20 February 2011

Sunday's Best

After an 8:30 departure last night and some emergency work below the city for this morning and early afternoon, I'm back to the scene of the crimes.  I walk up in line outside at 3:30 behind Volker Stewart of The Brewer's Art.  We have a half-hour wait before they let more folks in despite a few obvious departures; meanwhile the line expands from 4 to perhaps 50. It takes me 15 minutes to cop a seat--luckily, my "usual" upstairs seat at the window end of the bar.  The wi-fi is down, so I'm bogartting The Whistling Oyster's, which is coming in at dial-up speeds.......

De Glazen Toren Canaster winter Scotch ale 9.5% full serving: nice deep amber/mahagony, a delicious blend of sweet, spice, malt, and a white-wine/Belgian yeast finish.  Not classically "Scotch" per se, but would appeal to those who prefer the malty Scottish styles.

Oud Beersel Bersalis Tripel 330ml bottle 9.5% split with Mr. Stewart: blond and bright, but oddly packing an almost syrupy, heavy mouthfeel.  LOTS of body to this, but still not that sweet.  Sweet as you should expect for a tripel, but with a dry and yeasty finish.

Deca Westoek 330ml 6%, ordered strictly because I have no idea what it is, which makes it now unique in the upstairs bottle list:  hazy maerzen/amber color, rich head and retention.  Bottle notched Best before 11-2014.  Interesting--think a peppery, semi-sweet saison. easy-drinking but with lots of flavor.  A decided change-up at this stage of the weekend, like hitting a weizen amidst a week of IPAs. 

Struise Black Albert 330ml 13%(!) "Royal Stout":  Wow.  WOW. A rich mix of stout, fruit, and sherry/port character; 100 IBUs says the label.  Comparable to Brewdog Tokyo or DFH WWS, notes of figs, raisins, black cherries--fruitiness without being cloying.  A little smoke in the finish.  Someone order up the ski chalet and fireplace.  Bottom of the bottle is almost "chunky" with yeast.  A luxury, but what a treat.
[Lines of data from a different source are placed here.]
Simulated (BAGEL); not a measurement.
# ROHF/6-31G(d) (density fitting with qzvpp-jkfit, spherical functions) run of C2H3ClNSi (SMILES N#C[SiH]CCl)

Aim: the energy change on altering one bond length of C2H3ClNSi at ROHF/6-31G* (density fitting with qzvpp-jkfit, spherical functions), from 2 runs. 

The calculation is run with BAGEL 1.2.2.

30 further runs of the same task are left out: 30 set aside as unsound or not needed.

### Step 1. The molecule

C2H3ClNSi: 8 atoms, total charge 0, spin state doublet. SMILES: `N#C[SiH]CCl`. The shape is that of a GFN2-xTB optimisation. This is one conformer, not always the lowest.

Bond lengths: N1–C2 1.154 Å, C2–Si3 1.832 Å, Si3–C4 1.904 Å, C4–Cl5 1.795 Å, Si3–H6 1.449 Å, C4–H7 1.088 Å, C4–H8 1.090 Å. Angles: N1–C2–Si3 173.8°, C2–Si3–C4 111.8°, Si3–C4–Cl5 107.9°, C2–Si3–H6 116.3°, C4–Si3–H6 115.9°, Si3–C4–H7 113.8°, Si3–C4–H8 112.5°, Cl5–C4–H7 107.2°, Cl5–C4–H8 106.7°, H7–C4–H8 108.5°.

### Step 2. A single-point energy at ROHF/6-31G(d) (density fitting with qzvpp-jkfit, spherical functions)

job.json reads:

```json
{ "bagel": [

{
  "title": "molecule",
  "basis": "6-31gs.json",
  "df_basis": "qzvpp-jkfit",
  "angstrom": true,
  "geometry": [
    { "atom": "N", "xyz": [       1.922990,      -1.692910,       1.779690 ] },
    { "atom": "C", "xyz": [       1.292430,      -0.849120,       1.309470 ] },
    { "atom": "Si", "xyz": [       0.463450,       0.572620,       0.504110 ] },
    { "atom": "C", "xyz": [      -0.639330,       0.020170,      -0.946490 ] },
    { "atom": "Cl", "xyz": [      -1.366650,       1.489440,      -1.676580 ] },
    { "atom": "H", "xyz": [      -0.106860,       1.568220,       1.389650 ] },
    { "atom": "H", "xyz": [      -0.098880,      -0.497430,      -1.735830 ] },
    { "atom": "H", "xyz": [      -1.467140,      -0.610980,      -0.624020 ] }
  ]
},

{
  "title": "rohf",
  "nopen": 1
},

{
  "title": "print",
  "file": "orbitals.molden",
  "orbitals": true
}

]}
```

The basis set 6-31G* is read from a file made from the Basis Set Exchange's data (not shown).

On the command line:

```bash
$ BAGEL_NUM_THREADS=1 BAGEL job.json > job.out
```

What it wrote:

De Dochter Embrasse Whisky Barrel 9%:  a nice nose, but this is subdued, too subdued for many hardcore beer-geek types, but a nicer beer than the thin body and more subtle barrel flavors indicate.  A rich Scotch whisky character floating at the bottom of a strong stout.  Sort of easy-drinking at first, but gets rougher as the glass and bottle empty.  Notes of burnt coffee and peat in finish at end of glass.  Card with bottle suggests "Try. . . hot, maybe with a dash of whipped cream."  The hot, maybe not, but the whipped cream, I'd definitely try--REAL whipped cream, not the spray stuff.

Chuck Cook comes up and shares out Embrasse, and lets us sip his hoppy beer.  "I went up and asked them to give me a hoppy beer.  Sometimes you just need that palate cleanser after all those sweet and sour beers."  He has a point.  He REALLY has a point.